May 27, 2003
More Lisp Machine Video

If you see just one lisp machine movie this year, it should be this one (6.5 MB Quicktime MPEG4, 15 MB Quicktime non-MPEG4 which may be easier to play in linux). mirror 1: MPEG4, non-MPEG4; mirror 2: MPEG4, non-MPEG4; mirror3: MPEG4, non-MPEG4; thanks Xach, Dan Barlow and Andreas Fuchs!

Rainer Joswig has made another video (you can see his earlier video here) demonstrating what it's like to use a lisp machine. I think this one gives you a better sense of what it's like in day-to-day use, and why it was such a productive environment that people are still obsessed with these machines decades later.

[lisp machine screenshot]

Posted by jjwiseman at May 27, 2003 04:00 PM
Comments

Hmm yes, that's much better. I think I'd pay money for such things, using the street performer's protocol. In fact, one day it would be cool if someone would critique the lisp machine, since these things never seem real until you hear about their faults.

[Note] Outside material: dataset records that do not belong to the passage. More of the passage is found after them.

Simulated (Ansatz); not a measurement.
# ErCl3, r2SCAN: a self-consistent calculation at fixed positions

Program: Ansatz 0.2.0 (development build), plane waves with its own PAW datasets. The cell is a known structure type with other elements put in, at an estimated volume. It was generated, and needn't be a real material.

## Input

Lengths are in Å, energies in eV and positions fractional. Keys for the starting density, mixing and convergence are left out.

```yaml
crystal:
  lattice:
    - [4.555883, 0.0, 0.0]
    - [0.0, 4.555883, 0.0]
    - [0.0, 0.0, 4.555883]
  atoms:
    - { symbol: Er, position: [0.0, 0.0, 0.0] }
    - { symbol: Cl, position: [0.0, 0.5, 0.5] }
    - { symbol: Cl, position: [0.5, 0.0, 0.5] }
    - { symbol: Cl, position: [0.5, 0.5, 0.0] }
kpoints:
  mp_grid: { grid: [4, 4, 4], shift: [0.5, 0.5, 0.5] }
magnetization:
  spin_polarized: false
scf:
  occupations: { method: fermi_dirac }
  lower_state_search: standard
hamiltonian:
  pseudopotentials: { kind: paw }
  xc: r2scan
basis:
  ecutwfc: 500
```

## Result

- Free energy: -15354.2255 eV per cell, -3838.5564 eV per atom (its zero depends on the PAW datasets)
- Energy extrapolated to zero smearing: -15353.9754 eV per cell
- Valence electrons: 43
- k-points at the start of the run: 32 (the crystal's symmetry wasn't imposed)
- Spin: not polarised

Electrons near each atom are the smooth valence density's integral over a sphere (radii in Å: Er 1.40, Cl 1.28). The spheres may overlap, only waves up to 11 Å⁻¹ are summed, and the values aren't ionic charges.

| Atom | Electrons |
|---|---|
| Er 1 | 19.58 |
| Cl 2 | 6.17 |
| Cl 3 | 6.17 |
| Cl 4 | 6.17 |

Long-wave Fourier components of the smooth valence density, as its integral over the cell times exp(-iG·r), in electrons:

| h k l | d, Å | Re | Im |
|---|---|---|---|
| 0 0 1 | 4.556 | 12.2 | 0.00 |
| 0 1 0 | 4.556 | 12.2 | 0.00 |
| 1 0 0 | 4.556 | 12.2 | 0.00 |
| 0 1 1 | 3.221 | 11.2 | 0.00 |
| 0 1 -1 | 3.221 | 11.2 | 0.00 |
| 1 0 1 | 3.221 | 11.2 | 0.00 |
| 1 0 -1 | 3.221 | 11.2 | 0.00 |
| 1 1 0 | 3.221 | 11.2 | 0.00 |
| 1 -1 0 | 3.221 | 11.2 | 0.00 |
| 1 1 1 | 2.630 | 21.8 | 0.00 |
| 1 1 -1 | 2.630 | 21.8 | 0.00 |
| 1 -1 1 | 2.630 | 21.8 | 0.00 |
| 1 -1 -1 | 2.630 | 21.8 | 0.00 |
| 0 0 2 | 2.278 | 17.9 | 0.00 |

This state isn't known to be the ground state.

I find watching others programming vaguely peaceful. Whenever I pair with someone new I often gain a new view on things.

Posted by: on May 27, 2003 07:29 PM

i think posting a video to demonstrate a new tool is really great, since you just can't get the feel for some things by reading the documentation or without spending a long time to learn it all on your own.

Posted by: anon on May 28, 2003 12:00 PM

Oops, forget that time lapse comment. I kinda missed the whole audio narration on my first viewing. Now that's a whole lot better!

Posted by: Vladimir S. on June 1, 2003 10:40 PM

Hmm, probably I was just talking much...

Posted by: Rainer Joswig on June 2, 2003 10:01 AM

"Hmm, probably I was just talking much..."

Or my speakers were unplugged. The narration really explained a lot - the part that impressed me most was when zmacs prompted for a class, and the only thing the mouse highlighted was the class definition. If you make another video, more goodies like this would be nice. I actually have a request for something along these lines - I've heard that the locations of function definitions were stored on the system, and one command could open up zmacs and jump to the correct place in a file containing the specified function - something like that would be really sweet to see in action.

Posted by: Vladimir S. on June 2, 2003 08:53 PM

Rainer:
in http://kogs-www.informatik.uni-hamburg.de/~moeller/symbolics-info/leonardo/leonardo.html
i saw at the bottom "thanks to Rainer Joswig". Do you have Leonardo on your Lisp machine? can you show it?
:) Note, 100x thanks for the videos.

Posted by: Nahuel on June 13, 2003 06:19 PM

I got bored about 3/4 of the way thru. The machine is slow, point and click is slower than typing, where is the enhanced productivity??

Perhaps it finally concluded with the creation of a useful application, but otherwise having a neat tool is useless. Tools are needed for creation, spending all your time playing with a neat tool "noting how helpful it is -- and if I did this instead - or ... " only increases entrophy.

It's like having a Ferrari ... up on blocks. The wheels sure look pretty going around in circles.

Posted by: The Other Side on November 22, 2004 06:42 PM

The capturing process is what slowed it down.

The demo was not about creating an application. It was thought to demo the use interface. That's all.

This one (http://lispm.dyndns.org/mov/lispm-4.mov) is done with a newer version of the capturing software and shows almost the real speed.

Posted by: Rainer Joswig on November 23, 2004 01:30 AM

The created link above includes the closing parenthesis.